Business

Building A Healthy eCommerce Business In Brazil

From political strife to the Olympics snafu, Brazil’s last decade has been a rollercoaster ride. But there could be hope on the way, with recent political stability, a flourishing startup scene, growing mobile penetration and a healthy eCommerce appetite showing promise for innovators looking to do business in Brazil. The second-largest economy in the Americas poses its own set of unique challenges. Get the scoop in the latest PYMNTS.com Doing Business In Brazil report.

Though Brazil is working with a very cash-based economy — the country’s cash share stands at 22.2 percent of its GDP — that doesn’t mean there isn’t room for eCommerce businesses to help drive a change in the payment landscape. Pedro Pandolpho, owner of online health food business Pronto Light, recently joined PYMNTS to share how the payment methods for eCommerce businesses have shifted in recent years and what that could mean for the future of digital payments in Brazil.

Here is an excerpt of the conversation.

PYMNTS: Please provide us with a high-level overview of your business and the customers you serve.

PP: At Pronto Light, we produce, sell and deliver healthy frozen food. Our customers are local and urban, and they also fall within the middle to upper social classes.

PYMNTS: Can you describe the customer shopping experience today — and how that has changed in recent years?

PP: When we started our business eight years ago, we had a big challenge, specifically for two reasons. The first was that we were trying to sell healthy frozen food, and in Brazil, people tend to assume frozen food can’t be healthy. Also, when we decided to be an eCommerce business, it was difficult to sell our products online because people didn’t have an interest in the digital sales channel. I remember on our first website we used the drag-and-drop technology to allow consumers to literally drag and drop products into their online shopping cart, which was a good experience for shopping. But when tablets and smartphones appeared, the technology no longer worked on those devices, so we had to quickly make a new website to address the new demands of digital devices.

PYMNTS: How do people pay for the things they buy on your eCommerce site? How has that changed over the years?

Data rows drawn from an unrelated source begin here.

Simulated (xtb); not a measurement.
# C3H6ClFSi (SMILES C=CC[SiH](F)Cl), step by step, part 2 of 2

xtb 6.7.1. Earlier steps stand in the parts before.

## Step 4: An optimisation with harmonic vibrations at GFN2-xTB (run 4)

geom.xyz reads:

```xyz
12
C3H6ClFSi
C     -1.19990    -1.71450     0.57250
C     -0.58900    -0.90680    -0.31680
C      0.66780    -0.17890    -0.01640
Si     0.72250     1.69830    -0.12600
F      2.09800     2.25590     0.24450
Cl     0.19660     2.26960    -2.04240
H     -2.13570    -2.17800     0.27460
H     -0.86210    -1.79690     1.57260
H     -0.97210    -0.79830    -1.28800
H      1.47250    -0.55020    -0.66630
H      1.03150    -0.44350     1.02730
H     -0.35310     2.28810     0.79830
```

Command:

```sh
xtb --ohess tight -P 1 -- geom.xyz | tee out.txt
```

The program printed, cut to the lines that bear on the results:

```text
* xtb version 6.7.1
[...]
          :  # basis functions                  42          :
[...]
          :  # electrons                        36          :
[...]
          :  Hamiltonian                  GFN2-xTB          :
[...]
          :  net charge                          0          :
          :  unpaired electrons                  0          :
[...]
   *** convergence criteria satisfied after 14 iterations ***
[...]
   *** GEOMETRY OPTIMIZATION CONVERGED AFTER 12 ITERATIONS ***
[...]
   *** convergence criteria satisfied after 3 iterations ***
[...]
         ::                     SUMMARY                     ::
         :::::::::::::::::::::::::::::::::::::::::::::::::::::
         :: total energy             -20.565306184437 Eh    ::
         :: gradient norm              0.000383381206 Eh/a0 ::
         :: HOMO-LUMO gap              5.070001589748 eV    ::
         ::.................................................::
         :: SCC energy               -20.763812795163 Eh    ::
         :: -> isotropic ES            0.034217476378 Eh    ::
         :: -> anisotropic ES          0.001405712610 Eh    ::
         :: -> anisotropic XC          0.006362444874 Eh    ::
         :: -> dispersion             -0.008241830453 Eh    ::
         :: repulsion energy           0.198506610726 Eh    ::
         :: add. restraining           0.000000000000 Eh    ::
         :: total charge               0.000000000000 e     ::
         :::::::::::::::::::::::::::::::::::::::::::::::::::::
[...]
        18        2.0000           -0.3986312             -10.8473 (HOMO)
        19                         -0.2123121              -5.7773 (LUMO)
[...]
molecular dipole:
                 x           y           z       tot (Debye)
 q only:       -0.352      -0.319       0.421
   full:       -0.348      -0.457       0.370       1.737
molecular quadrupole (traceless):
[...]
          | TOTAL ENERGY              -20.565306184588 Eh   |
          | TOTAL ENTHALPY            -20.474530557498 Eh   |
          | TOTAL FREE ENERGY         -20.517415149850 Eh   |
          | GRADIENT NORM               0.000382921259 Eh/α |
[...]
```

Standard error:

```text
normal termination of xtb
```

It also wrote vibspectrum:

PP: At the start of our business, the payment method breakdown was 60 percent credit cards, 30 percent cash and 10 percent Boleto, the last of which is specific to Brazil. For the past five years or so, that has changed because we no longer work with cash and because credit card transactions now represent 85 percent of payments, 5 percent is Boleto and the remainder is made up of vouchers.

What we observed is the shift from 60 percent by credit cards to 80 percent, which showed that people were scared about paying with their credit cards on the internet.

However, that has changed drastically.

Last year, in November, we started accepting Visa Checkout on our website. It provides an easy way for consumers to buy things once they have registered their credit card with the service. It was a new technology for us, and I think it helps a lot of people with their shopping journey. But it’s still a very new product in Brazil, so people don’t necessarily know exactly what Visa Checkout is. No more than 5 percent of the credit card payments we receive are represented by Visa Checkout, but we’ve only been accepting it for two or three months. Visa is now pushing media and commercials to educate consumers on what Visa Checkout is, and I believe by the end of the year that percentage will surely increase for us.

PYMNTS: What has the impact of mobile to your business been, and how has that changed the way consumers engage with your business? You mentioned having to change the drag-and-drop technology because that didn’t work on mobile, but were there any other impacts?

PP: What we observed is that mobile and tablets are responsible for 65 percent of the access to our site, but when we talk about revenue, they account for only 25 percent. People check the website to know what they want, but when they shop, they go back to the desktop for buying. Even though our website is responsive on mobile and we have an app, what we see is that, when people want to buy, they still go to desktop. At a recent seminar in Brazil, this was a point they specifically discussed because it’s a common thing in the country: to have more views on mobile while the revenues are still generated on desktops. But I think that’s going to change.

PYMNTS: Are there any forms of payment that may be accepted in the future? What is on your payments roadmap?

PP: I know the payment technologies will change, but we are not looking at any other specific type of payment that is happening or may happen in the near future. Mobile payments for us already exist, and what I expect is that the number of mobile payments will increase in coming years as people get used to buying and paying for everything with their mobile devices.

PYMNTS: What will make the biggest impact on your business over the next five to 10 years? Why?

PP: It’s very hard to tell specifically because technology moves so fast. I would say that our capacity to adapt to new technologies that are coming is key. I don’t know what’s going to happen, but we want to be prepared. For example, years ago, businesses had to change their website every four or five years, but nowadays, people suggest changing everything in about a year or two. Things are going very fast, so our ability to adapt to all of these changes will be very important. Specifically talking about our segment here, within the health industry, what we observed is that globally people are looking to eat better and are accessing more information about their health. We are in a sector that is growing significantly. In talking about health products and technology, I think we have two positive industries that will keep us busy over the next five to 10 years.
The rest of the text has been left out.